Johnson v. Cochran

THORNAL, Justice.

By petition for a writ of habeas corpus, Johnson seeks release from imprisonment in the State prison.

To. dispose of the matter we must consider the validity of the sentence which petitioner is currently serving.

By the information it was charged that Johnson “did willfully and carelessly set fire to, or cause fire to be set to forest woods in wild land in Seminole County, Florida, not owned or controlled by Alan D. Johnson.”

After the trial Johnson was adjudged guilty and sentenced for the crime of “attempted willful, unlawfully [sic] burning of land.” On November 14, 1960, the petitioner was committed to the custody of the respondent “for a term of six (6) months to eighteen (18) months.” Numerous claims of illegality of the detention are alleged. The one which we discuss is the only one which appears to have merit. We issued the writ and now consider the matter upon the record, which includes the return of the respondent.

It is clear from the information, and indeed the return concedes, that the petitioner was charged with a violation of Section 590.08, Florida Statutes, F.S.A., which makes it unlawful “for any person to willfully or carelessly burn * * * wild lands * * * not owned or controlled by such person.” In view of our ultimate disposition of the cause we find it unnecessary to discuss the point that the information charges that the petitioner “did willfully and carelessly” set fire while the statute describes the offense in the alternative as “willfully or carelessly” setting fire. Inasmuch as the point was not raised before or during the trial we deem it too *66late now to urge this objection. The critical problem is that the penalty for a violation of Section 590.08, Florida Statutes, F.S.A., is prescribed by Section 590.14, Florida Statutes, F.S.A. By the last-cited section a “willful or intentional” violation is condemned as a felony which carries a maximum sentence to the State prison “for a'term of not more than three years.” A “careless” violation is a misdemeanor with a maximum sentence of three months in the county jail.

The petitioner was adjudged guilty of “attempted willful, unlawfully burning of land.” We construe the judgment of conviction as finding the petitioner guilty of attempting to commit a felony condemned by Section 590.08, supra, for which the penalty is prescribed by Section 590.14, Florida Statutes, F.S.A.

As pointed out by the return of the respondent, the substantive offense of “attempt” to commit a crime is penalized by Section 776.04, Florida Statutes, F.S.A. Under Section 776.04(3), when the offense attempted is punishable in the State prison for a term of less than five years, the maximum sentence which may be imposed for an “attempt” to commit the crime is “imprisonment in the county jail not exceeding one year.” Inasmuch as the petitioner was found guilty of attempting to commit a crime which carried a maximum penalty of three years, it is obvious that the maximum sentence which could be imposed upon him was one year in the county jail. Referring back to the sentence imposed, it will be recalled that he was committed to the custody of the respondent for imprisonment “for a term of six months to eighteen months.” The maximum limit of the sentence imposed upon the petitioner exceeds the maximum allowed by Section 776.04(3), supra. He is therefore entitled to be returned before the trial judge for imposition of a legal sentence.

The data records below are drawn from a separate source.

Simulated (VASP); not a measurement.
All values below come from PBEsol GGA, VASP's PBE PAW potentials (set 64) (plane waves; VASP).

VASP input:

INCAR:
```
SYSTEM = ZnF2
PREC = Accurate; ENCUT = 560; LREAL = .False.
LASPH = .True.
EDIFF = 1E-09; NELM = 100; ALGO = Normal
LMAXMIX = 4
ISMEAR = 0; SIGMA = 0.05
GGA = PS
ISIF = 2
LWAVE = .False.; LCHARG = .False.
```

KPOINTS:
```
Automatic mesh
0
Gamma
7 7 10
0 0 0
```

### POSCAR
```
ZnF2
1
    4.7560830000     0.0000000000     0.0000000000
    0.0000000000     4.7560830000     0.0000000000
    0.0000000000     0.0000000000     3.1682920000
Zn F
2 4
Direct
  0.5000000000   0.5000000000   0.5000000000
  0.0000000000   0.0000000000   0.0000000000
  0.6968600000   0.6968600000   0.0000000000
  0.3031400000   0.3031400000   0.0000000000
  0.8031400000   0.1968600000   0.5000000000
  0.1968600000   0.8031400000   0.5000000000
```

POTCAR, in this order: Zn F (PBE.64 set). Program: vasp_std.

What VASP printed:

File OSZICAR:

The respondent is directed to present the petitioner before the trial judge at the earliest possible opportunity for the imposition of a legal sentence consistent with this opinion. In this regard it is noted that the petitioner was committed to the custody of the respondent on November 14, 1960. In the event that petitioner has earned “gain time” allowances under Section 944.27, Florida Statutes, F.S.A., he would be entitled to a relatively early release from imprisonment. Respondent is, therefore, directed to arrange immediately for the presentation of the petitioner before the trial judge as above directed.

Petitioner is remanded to the custody of the respondent subject to directions as aforesaid for the imposition of a legal sentence.

It is so ordered.

ROBERTS, C. J., and HOBSON, DREW and O’CONNELL, JJ., concur.